A Revengers Tragedy provides the perfect platform for the very individual talents of director Alex Cox (Sid & Nancy, Repo Man).

Working from an impressive adaptation by Frank Cottrell Boyce of Thomas Middleton's 1607 play, he concocts a gloriously over-the-top revenge comedy-drama that could attract a cult following.

The updated play is transposed to gangland Liverpool of 2011, a ravaged city replete with partly demolished buildings and wrecked cars that is run by a corrupt duke and his vicious sons. Christopher Eccleston plays Vindici, a nobleman who returns to the city to avenge the murder of his bride, killed by the lusty duke (Derek Jacobi, sporting pale makeup and bright-red lipstick).

Vindici plots and counterplots against the duke's sons and other enemies until bloodshed and mayhem bring about the end of the rule of the duke and his clan. Eccleston is powerful as the conniving Vindici, while Jacobi is suitably outrageous as the nasty duke.

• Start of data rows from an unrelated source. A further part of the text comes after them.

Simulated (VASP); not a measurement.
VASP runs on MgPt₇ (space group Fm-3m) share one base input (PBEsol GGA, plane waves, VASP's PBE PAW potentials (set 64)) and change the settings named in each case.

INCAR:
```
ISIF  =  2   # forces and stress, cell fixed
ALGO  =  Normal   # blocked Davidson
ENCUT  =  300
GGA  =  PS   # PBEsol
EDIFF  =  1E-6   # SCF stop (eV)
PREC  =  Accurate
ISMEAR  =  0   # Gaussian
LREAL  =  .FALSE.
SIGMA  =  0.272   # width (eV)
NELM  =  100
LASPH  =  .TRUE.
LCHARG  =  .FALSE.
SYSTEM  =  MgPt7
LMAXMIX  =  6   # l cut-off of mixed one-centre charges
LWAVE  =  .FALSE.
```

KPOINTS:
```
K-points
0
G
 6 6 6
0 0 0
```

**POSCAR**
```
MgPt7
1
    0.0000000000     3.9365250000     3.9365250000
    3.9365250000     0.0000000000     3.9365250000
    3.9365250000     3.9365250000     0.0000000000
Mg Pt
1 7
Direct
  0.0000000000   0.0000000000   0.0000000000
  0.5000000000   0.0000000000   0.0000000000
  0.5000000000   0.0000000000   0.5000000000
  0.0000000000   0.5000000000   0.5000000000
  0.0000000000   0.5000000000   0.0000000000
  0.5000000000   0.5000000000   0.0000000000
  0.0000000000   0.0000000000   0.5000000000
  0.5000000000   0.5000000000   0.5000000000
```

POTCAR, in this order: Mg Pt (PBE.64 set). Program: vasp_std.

Perhaps best of all, though, is Eddie Izzard as the duke's scheming son Lussurioso. With delectable line delivery, he maintains a devious playfulness throughout the story. The film is also littered with various Liverpool-based performers, including Margi Clarke as Hannah and Antony Booth (father-in-law to British Prime Minister Tony Blair) as Lord Antonio.

There is a great deal of individualistic energy to Cox's film, which best of all achieves that great feat of not fitting into any easy cinematic bracket. Mixing comedy-drama with horror-revenge, he has constructed a refreshingly odd and highly watchable film.